Today, I met an angel at a coffee shop.

I am one that believes that everyone who walks in or out of your life is meant to teach you a lesson. Today, I got a text from a beta telling me that somehow, this story “lines up with everything I’m going through or have been through,” and “drops little life bombs on me. Some are good, some are discouraging, but something always happens in it to let me know it’s going to be okay.”
As I’m reading these messages, a man I have never spoken to, but often see watering the flowers at my favorite haunt, stopped me to ask me how my writing was going (I am unsure how he knew that I wrote). I mentioned that I had just received some wonderful feedback, and that it was really validating, as the story is so important to me.
This man plants wild flowers in planters.

What happened next is something I can only describe as otherworldly. We began talking, and he began to talk with me about the themes of my book, and the calling he believes certain people have toward writing. He went inside, and I texted my husband, “I just met an angel.”
When he came back out, he sat down beside me for a moment. He told me that he woke up yesterday with the word Feather in his mind, and it led him to watch a film called White Feather, which stirred something deep within him. He sat down to tell me about this corny old western from the fifties, because he felt like he should. I told him that the first song that came on this morning when I got in the car was a song called Feather.
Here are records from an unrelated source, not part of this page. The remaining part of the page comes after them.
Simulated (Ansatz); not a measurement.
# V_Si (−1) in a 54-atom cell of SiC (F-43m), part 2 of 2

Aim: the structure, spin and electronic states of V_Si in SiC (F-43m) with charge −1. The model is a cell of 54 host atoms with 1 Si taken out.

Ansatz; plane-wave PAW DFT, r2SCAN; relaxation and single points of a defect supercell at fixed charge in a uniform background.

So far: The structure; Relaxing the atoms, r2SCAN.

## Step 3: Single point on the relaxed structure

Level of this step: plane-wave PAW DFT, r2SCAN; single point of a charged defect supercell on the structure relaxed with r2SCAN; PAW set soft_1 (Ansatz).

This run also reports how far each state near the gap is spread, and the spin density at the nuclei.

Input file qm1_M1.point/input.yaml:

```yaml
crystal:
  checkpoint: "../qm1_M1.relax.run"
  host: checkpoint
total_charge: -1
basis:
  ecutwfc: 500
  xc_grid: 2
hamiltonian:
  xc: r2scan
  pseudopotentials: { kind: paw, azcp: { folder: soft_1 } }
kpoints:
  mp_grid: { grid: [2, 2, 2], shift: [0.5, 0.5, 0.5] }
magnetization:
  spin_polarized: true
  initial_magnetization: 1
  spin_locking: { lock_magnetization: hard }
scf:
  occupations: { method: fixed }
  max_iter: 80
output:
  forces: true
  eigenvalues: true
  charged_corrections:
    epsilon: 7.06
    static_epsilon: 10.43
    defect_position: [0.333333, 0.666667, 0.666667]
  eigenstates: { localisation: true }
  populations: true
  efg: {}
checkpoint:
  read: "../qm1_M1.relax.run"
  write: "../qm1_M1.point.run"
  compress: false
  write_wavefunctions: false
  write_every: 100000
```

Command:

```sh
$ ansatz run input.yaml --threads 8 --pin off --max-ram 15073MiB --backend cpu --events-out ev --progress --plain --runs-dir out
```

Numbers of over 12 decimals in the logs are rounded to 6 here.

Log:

Then, for no reason at all, he told me that some people are born into families where they do not fit, because they are to gain an empathy that will allow them to relate to others in extraordinary ways. In our fifteen minutes together, we spoke of grief, and our inability as a society to allow it to ebb and flow within us. That we don’t know how to support one another, and are afraid of the impact other people may have on our lives, so we refuse closeness. That we have forgotten to honor the connectedness we are called to feel with the earth, and with each other.
Throughout the day, I’ve felt drawn to this idea that we are all just wildflowers in planters. Each one of us, a mix of beautiful, eclectic, confined, but uncontrolled blooms. Today, I met an angel in a coffee shop who somehow felt the need to tell me what I needed to hear, and his message to me was honor. So friends, go out and honor your hearts. Honor your earth. Honor your loved ones, and those who’ve done you wrong because of their own broken hearts. Everything that happens is meant to guide you, if you just look close enough.
All my love, KW.
One response to “Wildflowers in Planters.”
Thanks for sharing your angel with us and for being one yourself.